Market Drivers Aug 18, 2015
UK CPI is a bit hotter
Comm dollars drop in CNY equity drops
Nikkei -0.33% Europe -0.32%
Oil $4.50/bbl
Gold $1117/oz.
Europe and Asia:
AUD RBA Minutes – reaffirm neutral stance
UK CPI 1.2% vs. 0.8%
North America:
USD Housing Permits 08:30
NZD Dairy Auction 08:30
UK CPI printed slightly better than expected sending cable through the 1.5650 level in morning London trade as it markets speculated that UK disinflation may have troughed. UK CPI printed at 0.1% on a year over year basis as the core reading rose to 1.2% from 0.8% prior. This is still a far cry from the 2% BoE target level and suggests that lower oil prices continue to dampen any price pressures in the system.
The price of UK goods and services as measured by the PPI data continued to decline with core reading that excludes the volatile food and energy sector declining -4.9% from -4.7% the month prior. The sharp decline in oil prices which today traded back to the $41/bbl level indicates that price pressures in UK economy are likely to be nonexistent for the foreseeable future.
Although the BoE has made countless statements that markets should “look past” the current data as they expect inflation to revive, the current data offers little evidence for such a thesis. Core inflation has hovered below the 1.0% mark for all of this year and this months pop to 1.2% is the first break of that level. Its difficult to imagine that inflation data will heat up materially anytime soon, given the slowdown in China and the multi year lows in energy prices.

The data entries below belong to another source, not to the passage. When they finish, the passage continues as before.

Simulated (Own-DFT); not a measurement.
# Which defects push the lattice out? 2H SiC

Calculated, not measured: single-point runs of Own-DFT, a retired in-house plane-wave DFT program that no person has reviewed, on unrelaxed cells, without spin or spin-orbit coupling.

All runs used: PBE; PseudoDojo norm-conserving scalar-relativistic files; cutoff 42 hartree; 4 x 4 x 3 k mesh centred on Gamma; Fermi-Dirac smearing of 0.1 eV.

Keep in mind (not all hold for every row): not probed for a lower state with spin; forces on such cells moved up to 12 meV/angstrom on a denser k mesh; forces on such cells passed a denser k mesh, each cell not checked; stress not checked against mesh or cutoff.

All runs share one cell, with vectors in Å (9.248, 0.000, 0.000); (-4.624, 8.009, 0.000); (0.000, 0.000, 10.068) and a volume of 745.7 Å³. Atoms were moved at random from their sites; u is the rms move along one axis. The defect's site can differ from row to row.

The market may therefore be getting ahead of itself as BoE is not likely to move on rates until 2016 and even then will do so only if the UK economy continues to operate at a steady pace. Cable has been trapped in a 1.5400-1.5600 range for the better part of the past 8 weeks and today’s data may push the pair through the 1,5700 level as longs hunt for stops, but we doubt that the unit will rise much higher than that over the near term horizon.
In North America today the calendar remains quiet with only Building Permits data on the docket and the low, slow level of trade that has characterized this summer doldrums may continue for yet another day. With little fresh news on the wires and many participants away from their desks, the markets may be content range trade until tomorrow’s FOMC minutes.